The National Tax Service (NTS) has announced a new initiative aimed at fostering investment and job creation by excluding small and medium-sized enterprises (SMEs) that meet certain criteria from regular tax audits for the fiscal year 2023. The details are outlined below.
l SMEs expanding investment
- Eligibility criteria:
SMEs under the Special Tax Treatment Control Law (excluding those in the grace period) for the fiscal year ended in 2023, with annual revenue of KRW 150 billion or less1) in 2023.
*1) Corporations: For entities with total assets of KRW 200 billion or more or engaged in professional services, annual revenue shall be less than KRW 50 billion.
Individuals: For professional service providers, annual revenue shall be less than KRW 50 billion.
Additionally, the SMEs shall plan to increase their investment ranging between 5% to 20% or more in 2025 compared to 2024 depending on their annual revenue volume as below.
Minimum investment growth rate by annual revenue
Annual revenue for FY2023 |
Less than KRW 50 billion |
Between KRW 50 billion and 150 billion |
General SMEs |
10% or more |
20% or more |
SMEs investing in non-metropolitan areas2) |
5% or more |
15% or more |
*2) SMEs that invest 80% or more in non-metropolitan areas (outside of Seoul, Incheon and Gyeonggi-do) qualify as SMEs investing in non-metropolitan areas.
The qualified SMEs are required to submit an investment expansion plan between November 1, 2024 and December 2, 2024, and ensure the plan is fully implemented.
- Exclusion:
The following are not eligible for exclusion from tax audits:
Dishonest businesses with tax in arrears, committing tax offenses, or accounting fraud.
Individuals who are required to submit a confirmation of compliant tax filing, but have failed to do so.
l SMEs creating jobs
- Eligibility criteria:
SMEs under the special tax treatment control law (excluding those in the grace period) for the fiscal year ended in 2023, with annual revenue of KRW 150 billion or less3) in 2023.
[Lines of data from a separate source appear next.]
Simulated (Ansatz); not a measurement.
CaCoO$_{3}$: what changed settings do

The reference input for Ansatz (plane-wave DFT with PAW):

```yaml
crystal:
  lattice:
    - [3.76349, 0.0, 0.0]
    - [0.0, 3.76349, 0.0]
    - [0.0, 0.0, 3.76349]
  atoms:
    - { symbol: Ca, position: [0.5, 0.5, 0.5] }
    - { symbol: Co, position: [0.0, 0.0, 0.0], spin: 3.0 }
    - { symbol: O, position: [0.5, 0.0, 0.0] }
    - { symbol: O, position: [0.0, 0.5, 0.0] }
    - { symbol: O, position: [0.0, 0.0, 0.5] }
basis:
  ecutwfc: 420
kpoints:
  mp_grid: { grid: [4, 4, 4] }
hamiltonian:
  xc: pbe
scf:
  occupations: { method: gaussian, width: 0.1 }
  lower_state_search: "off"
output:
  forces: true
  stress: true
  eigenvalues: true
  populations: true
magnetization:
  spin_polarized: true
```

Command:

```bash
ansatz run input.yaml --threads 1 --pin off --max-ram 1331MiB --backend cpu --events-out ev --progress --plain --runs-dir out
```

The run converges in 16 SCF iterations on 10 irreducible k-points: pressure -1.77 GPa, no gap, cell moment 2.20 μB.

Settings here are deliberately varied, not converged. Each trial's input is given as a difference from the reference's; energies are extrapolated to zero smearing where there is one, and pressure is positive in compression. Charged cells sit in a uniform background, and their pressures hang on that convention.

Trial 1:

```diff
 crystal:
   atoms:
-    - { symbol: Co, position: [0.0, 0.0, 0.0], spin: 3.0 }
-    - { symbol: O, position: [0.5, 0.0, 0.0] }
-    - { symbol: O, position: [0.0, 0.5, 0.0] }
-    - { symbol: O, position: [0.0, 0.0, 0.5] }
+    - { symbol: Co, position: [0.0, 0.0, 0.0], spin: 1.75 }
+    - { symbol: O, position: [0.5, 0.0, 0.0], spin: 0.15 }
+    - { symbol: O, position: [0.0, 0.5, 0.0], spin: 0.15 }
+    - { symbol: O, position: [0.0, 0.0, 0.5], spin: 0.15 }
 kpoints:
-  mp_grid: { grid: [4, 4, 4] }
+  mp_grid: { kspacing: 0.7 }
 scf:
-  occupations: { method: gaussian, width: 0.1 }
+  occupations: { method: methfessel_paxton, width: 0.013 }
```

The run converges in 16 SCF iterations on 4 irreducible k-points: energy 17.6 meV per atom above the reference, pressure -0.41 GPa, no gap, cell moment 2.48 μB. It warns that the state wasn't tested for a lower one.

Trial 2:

*3) Corporations: For entities with total assets of KRW 200 billion or more or engaged in professional services, annual revenue shall be less than KRW 50 billion.
Individuals: For professional service providers, annual revenue shall be less than KRW 50 billion.
Additionally, the SMEs shall plan to increase the number of full-time employees4) by 2% to 3% or more (net increase of at least one employee) in 2025 compared to 2024. They are required to submit a job creation plan between November 1, 2024 and December 2, 2024, and ensure it is implemented.
*4) The monthly average of the number of full-time employees at the end of each month during the relevant year
Job creation rate by annual revenue
Annual revenue for FY2023 |
Less than KRW 50 billion |
Between KRW 50 billion and 150 billion |
Minimum job creation rate |
2% or more |
3% or more |
- Exclusion:
The following are not eligible for exclusion from tax audits:
Business owners whose name has been publicly disclosed by the Ministry of Employment and Labor for failing to pay wages and compensation to employees, under Article 43-2 of the Labor Standards Act.
Dishonest businesses with tax in arrears, committing tax offenses, or accounting fraud.
Corporations that previously submitted a plan, but failed to achieve the minimum net increase of one full-time employee.
Individuals who are required to submit a confirmation of compliant tax filing, but have failed to do so.